Tuesday, March 24, 2020

Zero Zero Zero





When I see the name Stefano Sollima attached to something now, a film or a television series, I know I'm going to watch it.  Though I actually have yet to see (though this will soon change) his 22 part Romanzo criminale (2006-2008), about criminal and political doings in 1970's Italy, the decade there of the "Years of Lead"  -- so named because of the violence that saturated the country then -- I loved his gangster film Suburra (2015) and his second epic gangster series Gomorrah, which has completed four seasons now. While Sicario: Day of the Soldado caught some flak for various aspects, I liked its excitement and downright nastiness, its depiction of internecine warfare, something Sollima really excels at.  So I was excited to find he has a new series just released, called Zero Zero Zero, and with time on my hands like most everyone else, I watched it over a few nights.  It's on Amazon Prime. 

Sollima's gangster stuff takes place in Italy and Sicario 2, which has to do with drug cartels, takes place mainly in Mexico.  Zero Zero Zero combines both Italian gangsters and Mexican cartels as well as a father, daughter and son from the US who run a shipping company and serve as the transporters of a huge shipment of cocaine supposed to go from Mexico to Calabria, Italy.
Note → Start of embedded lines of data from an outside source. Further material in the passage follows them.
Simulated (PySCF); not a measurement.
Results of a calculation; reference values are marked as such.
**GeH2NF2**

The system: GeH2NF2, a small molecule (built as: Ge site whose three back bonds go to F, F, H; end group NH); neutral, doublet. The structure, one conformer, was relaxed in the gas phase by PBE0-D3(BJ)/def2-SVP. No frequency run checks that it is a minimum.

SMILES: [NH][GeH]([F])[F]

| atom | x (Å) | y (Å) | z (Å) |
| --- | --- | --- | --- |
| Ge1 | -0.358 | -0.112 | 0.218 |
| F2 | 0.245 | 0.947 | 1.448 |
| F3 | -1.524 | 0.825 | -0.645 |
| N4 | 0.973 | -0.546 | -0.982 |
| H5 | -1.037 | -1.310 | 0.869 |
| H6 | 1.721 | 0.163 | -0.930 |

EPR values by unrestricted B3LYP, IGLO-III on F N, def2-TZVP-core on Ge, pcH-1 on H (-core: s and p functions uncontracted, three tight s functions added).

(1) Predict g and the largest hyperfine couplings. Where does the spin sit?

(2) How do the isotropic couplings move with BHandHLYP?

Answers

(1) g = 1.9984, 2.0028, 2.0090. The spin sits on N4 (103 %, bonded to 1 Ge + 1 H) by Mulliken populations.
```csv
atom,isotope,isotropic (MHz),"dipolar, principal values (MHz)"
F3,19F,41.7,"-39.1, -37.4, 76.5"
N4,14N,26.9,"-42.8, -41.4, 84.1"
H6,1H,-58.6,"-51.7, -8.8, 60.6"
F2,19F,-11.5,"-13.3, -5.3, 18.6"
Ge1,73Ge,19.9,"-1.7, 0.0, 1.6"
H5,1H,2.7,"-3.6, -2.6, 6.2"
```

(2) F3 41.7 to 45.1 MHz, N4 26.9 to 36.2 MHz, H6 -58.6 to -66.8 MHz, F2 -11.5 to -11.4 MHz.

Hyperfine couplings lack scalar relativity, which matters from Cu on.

Adapted from the book by Italian writer Robert Saviano, co-created by Sollima, Zero Zero Zero doesn't cover territory we've never seen before.  But it covers what it does with a great level of detail and with commanding skill.  There are three ongoing plot threads: one in Mexico involving an elite group of Mexican soldiers who make a move in Monterrery to take over the drug trade, one in Calabria where there is conflict between and within Italian families for control of the drug trade, and the one involving the Lynwood family, the shippers.  We get a story that essentially follows one shipment of cocaine from its release in Mexico to its intended final location in Italy and all the jockeying for power, betrayals, maneuvering, and perilous detours that happen around this shipment.  The series had a huge budget, apparently, and has a very large cast, and looks absolutely great.  The first couple of episodes are directed by Sollima, the others by Janus Metz, who is Danish, and Pablo Trapero, an Argentinian filmmaker.  None of them shy away from violence and, what I especially love, none of them soften things. Zero Zero Zero is an example of a type of drama that, when well done, I love.  You follow a number of characters who have their loves and attachments -- they are human -- but who are not primarily what you might call likable.  They are interesting and compelling more than likable, and the story stays true to what they would do in their given situations, no matter what those actions are.  This has been true in every Stefano Sollima work I've seen so far.  He shows you behavior and emotions and people in serious conflict, doing tender things, horrible things, but he never ever moralizes.




Zero Zero Zero isn't perfect.  Every episode has a structuring device that is a little bit mannered; the episode begins a certain way and carries forward, then at a particular point, goes into slow motion and segues backward to show you what led up to what you've been watching.  It's a device that's arbitrary, to be honest, but it didn't take away from my overall pleasure.


Topnotch direction, excellent pacing, strong acting all around, with a cast that includes Andrea Riseborough, Dane DeHaan, Gabriel Byrne (in a small role) and a stone-cold and truly chilling Harold Torres, who plays the head of the Mexican soldiers that makes its move in the drug trade in Monterrey.  Riseborough and DeHaan play brother and sister, and she is the stronger of the two, the one running the shipping business responsible for the movement of the cocaine.  Did I say the Harold Torres character is cold; well, Riseborough's, without being evil, has ice water running through her veins as she does her work in a world dominated by some pretty nasty men.




One other thing: It's rare to see places like Dakar, Senegal or modern-day Casablanca in western productions, and Zero Zero Zero goes to these places with the same assurance and calm it depicts more familiar locales like Mexico and Italy.  In other words, it doesn't show us these places through "the exotic eye".  Beauty, corruption, violence, dealmaking -- they exist everywhere, behavior is consistent.  What differs from place to place is the motivation behind that behavior. 


I should say, too, that the whole production is enhanced very much by the musical score, kind of in the way Michael Mann films have such rich scores.  For Zero Zero Zero, it's by Mogwai, and it adds plenty, episode to episode, to the mood and tension.


Next up for Stefano Sollima, is an adaptation of a Tom Clancy book, Without Remorse, to star Michael B. Jordan.  The script is by Taylor Sheridan.  I've never read or had the slightest interest in reading Clancy's novels, nor have I even seen any of the other films made from his books (or the current Jack Ryan series on Amazon), but this one I expect I will watch.